Workers from the mining company Empresa Minera Vinto (EMV) in the Oruro department, began a strike on 16 May to demand the reinstatement of three trade union leaders dismissed by the new state administration. On 19 May EMV workers signed a memorandum of understanding with government officials, in which it was agreed that all measures of force would be lifted in exchange for a 15 day evaluation of the workers' demands by the Ministries of Mining and of Labour.

On 12 June, workers from the Sucre Telecommunications Cooperative (COTES) began a 24-hour strike to protest at the dismissal of a trade union leader and the 15-day suspension of two employees. The strikers announced further action would be taken together with the Departmental Federation of Basic Service Workers.

On 24 September the Mayor of Cercado responded to a strike by the public works union by outsourcing jobs, terminating the work of 30 micro-enterprises and leaving 300 employees out of work. The Labour Ministry's regional office stated that the workers' demands were justified, and described the dismissals as illegal. On 26 September the decision to dismiss 16 workers was reversed and the contracts of the microenterprises restored.
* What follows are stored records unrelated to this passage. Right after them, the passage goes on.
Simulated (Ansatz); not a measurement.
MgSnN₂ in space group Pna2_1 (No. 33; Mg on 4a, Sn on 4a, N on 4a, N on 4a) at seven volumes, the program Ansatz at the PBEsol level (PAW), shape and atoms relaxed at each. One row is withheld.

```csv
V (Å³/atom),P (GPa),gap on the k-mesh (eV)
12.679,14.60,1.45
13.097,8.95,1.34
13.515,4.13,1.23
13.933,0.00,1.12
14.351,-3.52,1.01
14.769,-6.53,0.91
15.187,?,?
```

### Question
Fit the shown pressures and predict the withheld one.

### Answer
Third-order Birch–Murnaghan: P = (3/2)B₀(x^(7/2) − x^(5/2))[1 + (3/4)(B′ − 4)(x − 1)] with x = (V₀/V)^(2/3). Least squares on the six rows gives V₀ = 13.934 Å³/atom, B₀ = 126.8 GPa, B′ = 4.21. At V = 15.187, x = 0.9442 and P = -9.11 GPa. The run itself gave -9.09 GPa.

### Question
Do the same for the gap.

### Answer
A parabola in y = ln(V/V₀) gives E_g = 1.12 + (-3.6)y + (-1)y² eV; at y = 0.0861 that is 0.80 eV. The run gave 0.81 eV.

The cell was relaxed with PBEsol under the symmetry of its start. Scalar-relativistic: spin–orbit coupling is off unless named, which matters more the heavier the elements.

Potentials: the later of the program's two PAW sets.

Unions march for right to be covered by the General Labour Law: On Tuesday 20 November the COB, the building workers' federation and the municipal workers formed an alliance to demand the inclusion of both sectors in the General Labour Law. The municipal workers were calling for the repeal of the Municipalities Act and the Civil Service Statute, and asking to be covered by the General Labour Law. The two laws they wanted repealed allow for freedom of recruitment by the municipal authorities and do not recognise social benefits for unionised municipal employees currently considered civil servants and mostly hired through contractors.

Union in crisis after workers laid off: The Departmental Service Workers' Union (SEDCAM) in the city of Sucre declared it was in crisis at the end of December because 30 service workers would be out of work from 1 January 2008 as their contracts were not going to be renewed.